During a merger or acquisition, it’s critical to consider corporate culture. The required cultural change often represents the soft underbelly of a merger or acquisition. Everyone agrees that it’s important, but it often takes a back seat to the stated cost synergies to be achieved and the new organizational footprint to be established.
Without addressing needed cultural changes, we slow down the attainment of the strategic synergies that were the goal in the first place. There are three things that mostly get in the way of effectively considering the corporate culture. First, we tend to underestimate the impact on the actual success of the venture, not just in morale but dollars. Also, leaders may not be able to comfortably deal with sensitive and personal issues that come with culture change as part of a merger or integration. And a degree of skill is required to effectively manage through a process that considers culture for the entire population of the new entity.

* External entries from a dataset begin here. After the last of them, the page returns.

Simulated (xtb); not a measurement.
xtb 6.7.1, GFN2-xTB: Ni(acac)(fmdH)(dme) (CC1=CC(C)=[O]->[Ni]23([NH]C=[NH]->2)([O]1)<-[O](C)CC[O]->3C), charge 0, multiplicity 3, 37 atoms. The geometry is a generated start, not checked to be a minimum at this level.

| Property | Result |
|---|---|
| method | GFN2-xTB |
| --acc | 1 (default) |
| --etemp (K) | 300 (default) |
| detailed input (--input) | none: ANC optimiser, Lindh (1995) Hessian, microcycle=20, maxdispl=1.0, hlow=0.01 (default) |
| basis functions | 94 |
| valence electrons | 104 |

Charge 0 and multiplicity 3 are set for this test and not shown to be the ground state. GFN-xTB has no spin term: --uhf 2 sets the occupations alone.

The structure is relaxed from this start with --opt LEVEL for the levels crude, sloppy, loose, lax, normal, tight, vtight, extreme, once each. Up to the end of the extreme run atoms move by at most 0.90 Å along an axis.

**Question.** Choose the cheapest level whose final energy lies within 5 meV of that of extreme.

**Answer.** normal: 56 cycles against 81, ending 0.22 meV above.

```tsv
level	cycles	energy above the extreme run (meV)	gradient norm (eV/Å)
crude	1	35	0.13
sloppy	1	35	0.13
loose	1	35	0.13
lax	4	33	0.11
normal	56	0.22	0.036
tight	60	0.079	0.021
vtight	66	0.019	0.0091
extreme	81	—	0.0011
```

Executives in charge of a merger or acquisition should keep these things in mind:
HR practitioners must facilitate a smooth transition following a merger or acquisition by ensuring that there is sufficient understanding and buy-in at the leadership level about the costs of not addressing the culture issue early in the process. It’s also a great opportunity for HR to lead this aspect of the process, as it often lacks a natural champion.
It’s essential to view the rapid creation of a compelling future state for the business – the ability to have authentic and honest dialogue as a leadership team and the ability to effectively engage the entire organization in the process – not as a nice-to-have but as a mission-critical insurance policy that will significantly increase the odds of hitting merger and integration goals on time.